There seems to be one constant in writing software. This one constant is quite often the bane of my software projects. That bane is a date. Not date as in woman. Not date as in fruit seed. Date as in expressing the current date and time. Handling dates will consume a significant percentage of development time when dates are somehow involved.
Consider:
Different countries have different languages and thus different names for months.
Different countries have different standard date notations, e.g. 9/17/07 (US) 07-09-17 (most of Europe).
Computers natively express dates as the number of seconds since January 1, 1970.
Some time zones are designated by acronym (EST, PST, etc.), some are designated by major cities (Asia/Bangkok), some have multiple names (UTC, GMT), and some have no name at all (UTC+7).
Some times zones are offset by 30 minutes.
Some time zones, but not all, observe daylight savings.
The first (and last) day of daylight savings observance changes from year to year at the whims of governments.
Leap years and leap seconds.
The International Date Line.
For any programmers out there who might be looking for advice, my recommendation is this. Keep just two pieces of information.
Keep the date in its native format, the number of seconds since January 1, 1970, in the UTC time zone.
Keep the name of the time zone you care about.
Those two pieces of information are the bare minimum you need to make any date conversion you might need. Bare minimum in this case is good. More data will only confuse the issue.

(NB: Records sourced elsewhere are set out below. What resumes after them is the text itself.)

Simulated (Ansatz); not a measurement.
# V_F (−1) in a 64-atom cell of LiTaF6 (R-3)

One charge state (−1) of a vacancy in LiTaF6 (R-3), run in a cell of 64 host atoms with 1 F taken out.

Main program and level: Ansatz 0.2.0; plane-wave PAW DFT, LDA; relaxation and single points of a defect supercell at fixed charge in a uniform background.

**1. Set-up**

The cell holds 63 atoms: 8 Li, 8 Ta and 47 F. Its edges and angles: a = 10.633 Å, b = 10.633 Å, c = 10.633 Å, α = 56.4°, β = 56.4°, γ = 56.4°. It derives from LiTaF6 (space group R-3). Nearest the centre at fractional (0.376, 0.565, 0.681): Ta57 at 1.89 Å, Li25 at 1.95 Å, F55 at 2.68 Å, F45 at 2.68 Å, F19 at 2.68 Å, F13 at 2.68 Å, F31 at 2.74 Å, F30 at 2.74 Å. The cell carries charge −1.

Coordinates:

You might think you want to record, for example, the day of the week (Monday). But then think what all goes in to converting Monday in PST to the same date in Thailand where it's already Tuesday. Then consider that it might be either PST or PDT in California. You have to check the date in California to see if it was PST or PDT; remember that it varies from year to year depending on the whims of governments.
Pulled eFingers:
Ngan 2007-09-17 12:14:10 US/Pacific
Wow...I never thought about how much work goes into all the programs/software I have on my computer.